On 4 May 2023, the International Social Tourism Organisation (ISTO) hosted a successful work meeting in Brussels to discuss "Measuring Social Sustainability in Tourism." The event was attended by some 40 participants from 12 different European countries, including representatives from the European Commission's DG Grow.
The meeting began with welcome words from Yves Godin, Secretary General of ISTO, as well as from ISTO President Isabel Novoa and ISTO Europe President Muriel Antoniotti. Charles Bélanger, ISTO Director, then gave an introduction to the background, definition, and fields of application of social sustainability in tourism.
Elfa Kere, Policy Officer - Tourism from the European Commission's DG Grow, presented the social component of the Transition Pathway for Tourism. This was followed by presentations from different regions and countries, including Catalunya, Wallonia, and Portugal, who shared their experiences working on social indicators in tourism. The presentations generated lively discussions among participants, who shared their own perspectives and proposals for indicators.
One of the highlights of the meeting was the identification of common indicators, which will be crucial in promoting social sustainability in tourism. Participants agreed on the importance of collaboration and the need for a common framework that can guide stakeholders in measuring and promoting social sustainability in tourism.

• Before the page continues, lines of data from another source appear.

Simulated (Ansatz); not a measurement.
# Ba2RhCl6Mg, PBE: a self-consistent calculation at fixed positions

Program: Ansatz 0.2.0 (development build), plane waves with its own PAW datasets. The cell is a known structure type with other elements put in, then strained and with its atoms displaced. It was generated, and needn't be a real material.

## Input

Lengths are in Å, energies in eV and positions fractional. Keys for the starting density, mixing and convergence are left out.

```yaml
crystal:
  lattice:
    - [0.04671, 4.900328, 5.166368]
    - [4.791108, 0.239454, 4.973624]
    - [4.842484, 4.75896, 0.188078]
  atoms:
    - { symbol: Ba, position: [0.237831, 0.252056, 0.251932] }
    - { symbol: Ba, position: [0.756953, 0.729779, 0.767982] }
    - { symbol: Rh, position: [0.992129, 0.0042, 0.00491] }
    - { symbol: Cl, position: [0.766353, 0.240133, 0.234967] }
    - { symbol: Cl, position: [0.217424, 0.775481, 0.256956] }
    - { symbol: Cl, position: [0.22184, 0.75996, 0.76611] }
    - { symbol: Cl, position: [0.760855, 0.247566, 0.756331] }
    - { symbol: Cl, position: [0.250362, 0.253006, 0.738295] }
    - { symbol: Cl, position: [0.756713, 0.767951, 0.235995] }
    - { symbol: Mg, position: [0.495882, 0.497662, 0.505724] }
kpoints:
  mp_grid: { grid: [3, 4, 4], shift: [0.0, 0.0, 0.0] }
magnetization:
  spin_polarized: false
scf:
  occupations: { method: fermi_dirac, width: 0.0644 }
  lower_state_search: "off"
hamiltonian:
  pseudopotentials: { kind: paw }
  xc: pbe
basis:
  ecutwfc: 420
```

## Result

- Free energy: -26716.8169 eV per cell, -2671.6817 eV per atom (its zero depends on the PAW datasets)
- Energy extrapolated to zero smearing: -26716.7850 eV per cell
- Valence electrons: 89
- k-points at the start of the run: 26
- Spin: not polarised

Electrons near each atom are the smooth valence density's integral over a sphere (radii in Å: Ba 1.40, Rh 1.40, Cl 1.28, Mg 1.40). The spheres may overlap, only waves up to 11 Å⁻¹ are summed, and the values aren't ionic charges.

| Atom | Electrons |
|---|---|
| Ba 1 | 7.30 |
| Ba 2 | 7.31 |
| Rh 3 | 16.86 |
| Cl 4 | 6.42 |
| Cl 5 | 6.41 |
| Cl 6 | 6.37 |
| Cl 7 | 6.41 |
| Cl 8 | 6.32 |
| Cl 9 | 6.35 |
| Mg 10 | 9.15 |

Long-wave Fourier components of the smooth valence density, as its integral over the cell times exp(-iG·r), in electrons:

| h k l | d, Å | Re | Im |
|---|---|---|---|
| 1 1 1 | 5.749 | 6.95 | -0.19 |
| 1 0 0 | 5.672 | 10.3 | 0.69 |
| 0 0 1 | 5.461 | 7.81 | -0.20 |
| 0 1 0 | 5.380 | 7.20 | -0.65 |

The meeting also contributed to the ongoing efforts of ISTO to develop an "Observatory of Fair and Sustainable Tourism for All." This project aims to collect data, share knowledge, and promote good practices relevant to the sector. The work meeting was a key step in this direction, as it helped identify common indicators and foster collaboration among stakeholders.
It is worth noting that a similar meeting will take place on May 17, 2023, in Oaxtepec (Mexico), as part of the "Encuentro de las Américas de Turismo Social." The meeting will provide an opportunity to gather perspectives from public authorities in the Americas and include them in the development of common indicators and the Observatory.